On the Fourth of July, 2004, the daily newspaper of Lexington, Ky., issued an unusual correction. "It has come to the editor's attention," the notice began, "that the Herald-Leader neglected to cover the civil rights movement. We regret the omission."
What I relish about this "correction" which appeared on the front page and continued for 2,000 words is how concisely it illustrates two fundamental problems of journalism. First, sometimes, we get the story wrong in ways so sweeping and consequential that they laughably exceed the capacity of the errata section. Second, we don't have effective tools for dealing with these large-scale mistakes.
I regret the omission and, given the high stakes of journalism, you probably should, too. True, unlike surgeons, we reporters can't cut off the wrong limb. But we can help cut desperate people off from assistance, as we did when false reports of mayhem in post-Katrina New Orleans prevented rescue workers from providing timely aid. True, unlike pilots, our mistakes can't bring down a plane but they can cost someone their job (see: Shirley Sherrod) or help bring on an unnecessary war (see: Iraq).
Given such potentially grave consequences, why isn't journalism better at understanding and acknowledging our errors? One answer is that the way we think about mistakes is, itself, mistaken. Most of us assume that serious errors are rare, that truly bad mistakes are committed only by truly bad or inept people, and that most mistakes are the product of individual rather than systemic causes. All three assumptions are wrong. Reporters make serious mistakes routinely, and we do so not because we are immoral, but because of the nature of journalism, and of the human mind.
Consider two rich sources of error. The first is the echo-chamber effect. Scientists replicate one another's experiments in order to verify or disprove their findings. Journalists, by contrast, often just replicate one another's conclusions. That goes some way toward explaining how the massive myth of Pfc. Jessica Lynch's Iraq heroics grew out of a single inaccurate story in the Washington Post.
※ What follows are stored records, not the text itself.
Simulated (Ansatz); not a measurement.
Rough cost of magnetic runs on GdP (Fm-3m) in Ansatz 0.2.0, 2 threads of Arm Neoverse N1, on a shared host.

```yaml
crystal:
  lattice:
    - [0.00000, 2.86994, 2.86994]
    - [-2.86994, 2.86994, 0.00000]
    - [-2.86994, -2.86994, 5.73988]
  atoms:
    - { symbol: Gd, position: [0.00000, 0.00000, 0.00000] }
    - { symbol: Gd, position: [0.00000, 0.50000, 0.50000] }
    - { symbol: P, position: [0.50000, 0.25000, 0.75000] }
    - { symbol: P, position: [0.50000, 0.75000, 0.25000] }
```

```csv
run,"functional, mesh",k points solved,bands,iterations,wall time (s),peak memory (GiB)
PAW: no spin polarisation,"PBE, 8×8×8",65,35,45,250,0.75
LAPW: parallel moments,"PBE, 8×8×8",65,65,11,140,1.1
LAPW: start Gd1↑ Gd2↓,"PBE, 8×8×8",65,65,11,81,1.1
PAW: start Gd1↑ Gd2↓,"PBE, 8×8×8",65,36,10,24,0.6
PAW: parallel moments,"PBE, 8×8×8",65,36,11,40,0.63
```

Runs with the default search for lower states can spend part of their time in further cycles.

The second is the double whammy of journalism's shrinking profit margin and growing news hole. Thoroughly investigating a story takes time and money, but reporters increasingly resemble doctors in an understaffed emergency room, working under immense time pressure with inadequate resources. Those conditions are not exactly conducive to the stodgy, time-consuming business of accuracy: verifying quotes, contacting additional sources, fact-checking claims.
To these journalism-specific problems, we could add a whole series of species-wide foibles, whose effects can be pernicious in our line of work. One is the phenomenon known as confirmation bias: the tendency to seek out and emphasize evidence that supports our beliefs, while ignoring or discounting potential counterevidence. The sociologist Charles Tilly captured the workings of confirmation bias in the journalist nicely, when he observed that reporters don't contact sources looking for information, but rather for "rhetorical assistance," as he put it, "a quotable bit that will reinforce the point they already want to make."
Nor are we journalists immune to all the other forms of bias. Think again of the quasi-hysterical coverage of Katrina: the uncritical regurgitation by reporters of claims of mass murder, children being raped, gang wars in the Superdome. Those claims proved hyperbolic to the point of sheer invention: according to journalist W. Joseph Campbell in Getting It Wrong, only six people died in the Superdome (four of natural causes, one of a drug overdose, one an apparent suicide), and not a single claim of sexual assault was ever substantiated. To the observation that these reports would not have flourished in the same fashion if the catastrophe had struck a middle-class white population, Washington Post columnist Donna Britt put it best: "No kidding."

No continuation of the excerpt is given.